Sentiment Analysis with Python

Lab 2: Code-Along

Agenda

  1. Sentiment Analysis

  2. Python Sentiment Library - VADER

  3. Perform Sentiment Analysis with VADER Library

    • Import and Preprocess Data (Lab 1.2; Lab 1.3)

    • Get Sentiment Values

    • Sentiment Value Summaries and Visualization

      • Sentiment Counts (Lab 1.4)

      • Single Sentiment Value (Lab 1.4)

      • Sentiment Over Time

Sentiment Analysis

What is sentiment analysis?

Sentiment analysis is a natural language processing (NLP) technique used to determine the sentiment or opinion expressed in a piece of text. It involves analyzing the text to classify its polarity as positive, negative, or neutral. This analysis can be applied to various forms of text, such as product reviews, social media posts, customer feedback, user experience and more.

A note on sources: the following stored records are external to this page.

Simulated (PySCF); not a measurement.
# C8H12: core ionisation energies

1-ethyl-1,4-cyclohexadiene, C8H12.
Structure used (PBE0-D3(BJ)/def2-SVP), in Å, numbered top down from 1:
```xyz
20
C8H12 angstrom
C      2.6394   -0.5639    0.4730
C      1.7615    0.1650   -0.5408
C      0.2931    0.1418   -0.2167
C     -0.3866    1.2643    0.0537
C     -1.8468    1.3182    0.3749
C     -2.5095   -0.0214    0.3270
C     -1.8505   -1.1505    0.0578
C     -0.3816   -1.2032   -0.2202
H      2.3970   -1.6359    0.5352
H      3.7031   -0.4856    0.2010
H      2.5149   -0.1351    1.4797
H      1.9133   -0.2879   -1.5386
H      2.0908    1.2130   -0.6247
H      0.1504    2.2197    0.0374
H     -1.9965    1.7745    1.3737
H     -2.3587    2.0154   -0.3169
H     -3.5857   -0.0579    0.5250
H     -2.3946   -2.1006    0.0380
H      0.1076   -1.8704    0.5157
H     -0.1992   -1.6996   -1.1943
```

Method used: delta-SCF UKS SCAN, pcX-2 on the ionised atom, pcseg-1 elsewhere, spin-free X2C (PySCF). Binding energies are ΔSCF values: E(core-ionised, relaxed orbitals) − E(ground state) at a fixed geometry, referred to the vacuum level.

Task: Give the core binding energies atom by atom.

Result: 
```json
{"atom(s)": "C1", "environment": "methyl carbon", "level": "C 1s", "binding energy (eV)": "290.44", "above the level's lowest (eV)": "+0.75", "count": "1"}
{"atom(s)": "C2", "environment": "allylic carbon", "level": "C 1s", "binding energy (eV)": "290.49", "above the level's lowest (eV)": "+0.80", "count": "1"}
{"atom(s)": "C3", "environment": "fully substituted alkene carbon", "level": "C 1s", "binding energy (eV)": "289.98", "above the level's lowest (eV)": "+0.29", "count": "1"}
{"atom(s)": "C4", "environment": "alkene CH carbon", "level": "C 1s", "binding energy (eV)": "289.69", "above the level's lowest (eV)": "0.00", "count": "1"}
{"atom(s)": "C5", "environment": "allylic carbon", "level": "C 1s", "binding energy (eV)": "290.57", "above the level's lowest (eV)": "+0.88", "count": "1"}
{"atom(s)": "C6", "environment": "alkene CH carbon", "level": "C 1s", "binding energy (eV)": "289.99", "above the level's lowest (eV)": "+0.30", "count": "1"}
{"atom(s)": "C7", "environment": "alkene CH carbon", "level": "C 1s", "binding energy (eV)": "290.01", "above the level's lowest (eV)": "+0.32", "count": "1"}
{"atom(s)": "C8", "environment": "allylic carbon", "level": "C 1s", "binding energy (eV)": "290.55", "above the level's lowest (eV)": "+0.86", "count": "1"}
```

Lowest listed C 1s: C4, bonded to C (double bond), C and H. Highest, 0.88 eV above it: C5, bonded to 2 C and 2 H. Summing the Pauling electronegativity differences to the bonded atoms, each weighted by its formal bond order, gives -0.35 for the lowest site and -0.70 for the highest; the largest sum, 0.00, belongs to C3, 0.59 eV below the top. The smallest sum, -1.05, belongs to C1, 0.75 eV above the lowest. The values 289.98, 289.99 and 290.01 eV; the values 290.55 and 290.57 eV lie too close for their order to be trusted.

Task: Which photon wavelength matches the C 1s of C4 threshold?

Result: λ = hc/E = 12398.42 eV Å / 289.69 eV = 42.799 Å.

Python Sentiment Library - VADER

VADER

VADER (Valence Aware Dictionary and sEntiment Reasoner) is a lexicon and rule-based sentiment analysis tool specifically designed for analyzing sentiments in social media texts.

  • Lexicon-based: VADER uses a lexicon (dictionary) that maps words to sentiment scores (positive, negative, neutral). Each word in the lexicon is rated based on its sentiment polarity.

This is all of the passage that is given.